Instead, Fisher began a career in law enforcement in Sharonville in suburban Cincinnati, where he and Regina started their family.
While at Sharonville, he established the department's Honor Guard and visited Washington, D.C., renewing a sense of patriotism he could not ignore, he said.
Fisher first inquired about enlisting in the U.S. Marine Corps.
"The recruiter said, 'I don't know. You're 30 years old -- that's pretty old for boot camp,' but I knew I could do it, physically," said Fisher, who was preparing to sign on the dotted line when a supervisor at Sharonville, a chief petty officer in the Coast Guard, suggested he join the "Coasties."
"He knew I loved being on the water, so I talked to the recruiter and they had a program that was a perfect fit for me," Fisher said.
Following his deployment to Kuwait, he was sent to Bay St. Louis, Mississippi, for three weeks in 2005 as part of a search-and-rescue mission in the aftermath of Hurricane Katrina.
"It still amazes me the devastation a hurricane can do," said Fisher, who recalls one of the most meaningful moments of his military career as when a resident insisted on buying the food and toiletries he had selected at a local store, one of the few that was open in the area.
Fisher finished his military career in 2009 at the Coast Guard's Marine Safety Detachment Unit in Cincinnati; by then he was a lieutenant with Sharonville police and the city's deputy city manager.
In December 2011, he came to Hilliard as the division's deputy chief and in September 2015 was named chief after the retirement of Doug Francis.
Staging for the Veterans Day parade will begin at 5:30 p.m. Nov. 11 at Gate 5 of the Franklin County Fairgrounds, on the south side of Northwest Parkway and east of the Joint Safety Services Building, 5181 Northwest Parkway, said Tom Rowe, commander of American Legion Memorial Post 614 in Hilliard.
Registration is free, but it is required prior to the event. To register or for more information, go to hilliardvetparade.com.

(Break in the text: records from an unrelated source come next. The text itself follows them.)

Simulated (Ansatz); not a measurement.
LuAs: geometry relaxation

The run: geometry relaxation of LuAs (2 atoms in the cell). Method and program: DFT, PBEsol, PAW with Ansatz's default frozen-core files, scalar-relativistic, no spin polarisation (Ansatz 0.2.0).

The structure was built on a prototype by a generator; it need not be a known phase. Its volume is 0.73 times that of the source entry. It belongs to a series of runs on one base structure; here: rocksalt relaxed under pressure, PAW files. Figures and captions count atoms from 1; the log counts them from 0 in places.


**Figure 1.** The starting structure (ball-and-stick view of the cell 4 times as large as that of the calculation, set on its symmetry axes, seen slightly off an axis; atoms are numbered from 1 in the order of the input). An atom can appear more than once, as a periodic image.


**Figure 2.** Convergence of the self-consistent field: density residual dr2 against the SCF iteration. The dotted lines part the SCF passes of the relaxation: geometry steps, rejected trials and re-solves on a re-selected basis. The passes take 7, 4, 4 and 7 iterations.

The parade will proceed west on Northwest Parkway, south on Avery Road to Main Street, southwest and south on Main Street, west on Cemetery Road to Scioto Darby Road, west on Scioto Darby and south on Veterans Memorial Drive, where it will conclude with a short ceremony at the Veterans Memorial at Roger A. Reynolds Municipal Park, 3800 Veterans Memorial Drive.